A Parachutist's Transceiver

By L.T. Arthur H. Copland, CAP

Communications Officer. Parachute Group 639, 18419 Santa Rosa Dr., Detroit, 21, Mich.

The para-talkie is given a test in the field by Lt. Ralph Berkhausen, CAP - RF Cafe

The para-talkie is given a test in the field by Lt. Ralph Berkhausen, CAP, using the special parachutist's antenna attached to his leg. (for some reason this guy reminds me of Nicholas Cage)

The" para-talkie" with flexible braid antenna attached - RF Cafe

The" para-talkie" with flexible braid antenna attached. The change-over switch is in front, the power switch on the bottom, and the headphone and mike connectors on top, The extra stand-off insulator is provided for supporting a whip-type antenna for ground use.
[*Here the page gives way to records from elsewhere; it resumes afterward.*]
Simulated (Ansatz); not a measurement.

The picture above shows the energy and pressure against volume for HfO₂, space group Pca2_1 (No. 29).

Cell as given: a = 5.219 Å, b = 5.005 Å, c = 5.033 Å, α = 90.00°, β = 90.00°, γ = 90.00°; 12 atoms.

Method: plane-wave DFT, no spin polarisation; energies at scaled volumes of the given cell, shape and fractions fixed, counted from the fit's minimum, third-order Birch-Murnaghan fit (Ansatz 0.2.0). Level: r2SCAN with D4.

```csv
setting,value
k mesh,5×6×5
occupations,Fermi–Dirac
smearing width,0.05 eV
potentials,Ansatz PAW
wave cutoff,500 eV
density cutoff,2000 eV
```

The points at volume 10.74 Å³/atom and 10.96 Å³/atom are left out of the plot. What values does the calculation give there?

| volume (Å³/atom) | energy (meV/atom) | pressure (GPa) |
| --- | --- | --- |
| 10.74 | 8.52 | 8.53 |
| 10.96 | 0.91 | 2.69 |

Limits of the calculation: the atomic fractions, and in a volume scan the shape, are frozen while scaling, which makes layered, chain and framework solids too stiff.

A 'chutist is aided in his descent by instructions received via the para-talkie - RF Cafe

A 'chutist is aided in his descent by instructions received via the para-talkie, which he carries strapped to his body.

When parachute instructors of a Michigan CAP wing wanted some means of communicating with student jumpers in the air, the radio crew set out to solve the problem. The result was the development of the tiny transceiver unit described in this article. The acorn-type detector-oscillator tube and the two miniature audio tubes operate from a pair of midget-sized 33-volt "B" batteries and a single flashlight cell. A rig of this type also will find many applications in WERS and ham work on terra firma.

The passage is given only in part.